Updated: Gore Ridge Fire nears full containment
September 15, 2016
The Gore Ridge Fire is nearing full containment. Local fire authorities hope to reach 100 percent containment on the blaze today, Thursday Sept. 15.
According to Grand Fire Protection District (GFPD) Assistant Chief Schelly Olson containment on the fire stands at approximately 60 percent as of 9:30 a.m. Thursday morning. Cool overnight temperatures and moisture that fell in the area kept the fire contained to under nine-acres. The last official tally given by County authorities on Wednesday Sept. 14 listed containment at 35 percent and the size of the fire at just over eight-and-a-half-acres.
Officials are optimistic they will bring the fire under full containment today and hope to be able to allow residents of the area to return home sometime Friday. Grand County Road 14 South remains closed and the evacuation order for the Gorewood Estates housing subdivision remains in effect.
Incident Command on the fire was transferred from Grand County Sheriff Brett Schroetlin to Grand Fire's Assistant Chief Brad White Thursday morning at 8 a.m. Fire crews will be working to wet the main burn area today, setting up sprinklers and monitoring for hotspots. Firefighting efforts for Thursday will focus on ground-based resources only.
"Firefighters will be working on soaking the interior of the fire," Assistant Chief Olson said. "Getting a lot of water in there and cooling the interior."
The helicopter that was used Tuesday and Wednesday to battle the blaze has returned home as has the reconnaissance focused Multi-Mission Aircraft that was brought in for aerial surveillance and monitoring of hotspots. As of Thursday morning no structures were lost and no injuries have been reported.

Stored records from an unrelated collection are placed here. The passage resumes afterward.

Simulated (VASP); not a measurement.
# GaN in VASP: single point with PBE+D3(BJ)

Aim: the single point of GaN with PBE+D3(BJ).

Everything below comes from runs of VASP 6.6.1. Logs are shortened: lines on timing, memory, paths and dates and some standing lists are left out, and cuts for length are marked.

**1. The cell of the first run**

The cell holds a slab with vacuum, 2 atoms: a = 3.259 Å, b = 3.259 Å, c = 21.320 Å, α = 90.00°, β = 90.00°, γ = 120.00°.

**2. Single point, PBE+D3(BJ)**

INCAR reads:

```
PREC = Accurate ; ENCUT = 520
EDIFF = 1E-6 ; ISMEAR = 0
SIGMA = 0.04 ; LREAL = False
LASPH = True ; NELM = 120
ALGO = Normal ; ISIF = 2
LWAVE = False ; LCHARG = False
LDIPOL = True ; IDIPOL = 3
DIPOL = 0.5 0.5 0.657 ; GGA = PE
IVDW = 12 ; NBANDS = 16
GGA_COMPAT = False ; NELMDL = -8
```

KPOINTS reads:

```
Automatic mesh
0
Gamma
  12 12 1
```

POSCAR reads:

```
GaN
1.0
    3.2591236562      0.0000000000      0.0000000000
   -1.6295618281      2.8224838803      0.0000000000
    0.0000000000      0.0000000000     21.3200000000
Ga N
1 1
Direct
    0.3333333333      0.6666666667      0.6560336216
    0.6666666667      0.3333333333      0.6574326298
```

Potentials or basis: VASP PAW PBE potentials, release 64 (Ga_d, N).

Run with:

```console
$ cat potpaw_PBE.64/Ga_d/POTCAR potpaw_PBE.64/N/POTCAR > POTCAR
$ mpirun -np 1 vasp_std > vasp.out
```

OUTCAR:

The Gore Ridge Fire kicked off on Tuesday Sept. 13 around mid-day. The Grand County Sheriff's Office (GCSO) is investigating the cause of the blaze though initial reports indicated the fire was the result of a slash pile burn that got out of control. The fire burned through heavily timbered forestland, ironically located just a short distance outside of the Kremmling Fire Protection District's boundaries, on the far eastern flank of the Gore Range slightly north of the Gore Canyon.
Fire crews that battled the blaze were forced to contend with thick stands of beetle kill pine, which poses a significant blow over hazard to firefighters, and steep mountain slopes with circuitous winding roads providing access. The main fire area was significantly close to several homes in the region with the main burn area smoldering just a few hundred yards from a large hillside residence that was seriously threatened by the fire.
On Wednesday Sept. 14 Grand County Sheriff Brett Schroetlin said there is no plan to reinstate the recently terminated fire restrictions for Grand County. "We consider this an isolated event," Sheriff Schroetlin said. He went on to explain local authorities continuously assess the fire danger in Grand County and at this time there is no need to put the restrictions back into place.
A Community Meeting will be held in the CSU Extension Office of the Kremmling Fairgrounds at 11 a.m. on Thursday Sept. 15 with updates on the ongoing suppression efforts.
Multiple local, state and federal agencies responded to the fire and provided assistance. Working on the Gore Ridge Fire were: the Kremmling Fire Protection District, the GFPD, the Hot Sulphur Springs/Parshall Fire Protection District, the Grand Lake Fire Protection District, the East Grand Fire Protection District, the GCSO, the Grand County Office of Emergency Management, Grand County EMS, Kremmling Police, the US Forest Service, the Bureau of Land Management, the Colorado Division of Fire Prevention and Control, the Craig Hotshots crew and the Juniper Valley Hotshots crew.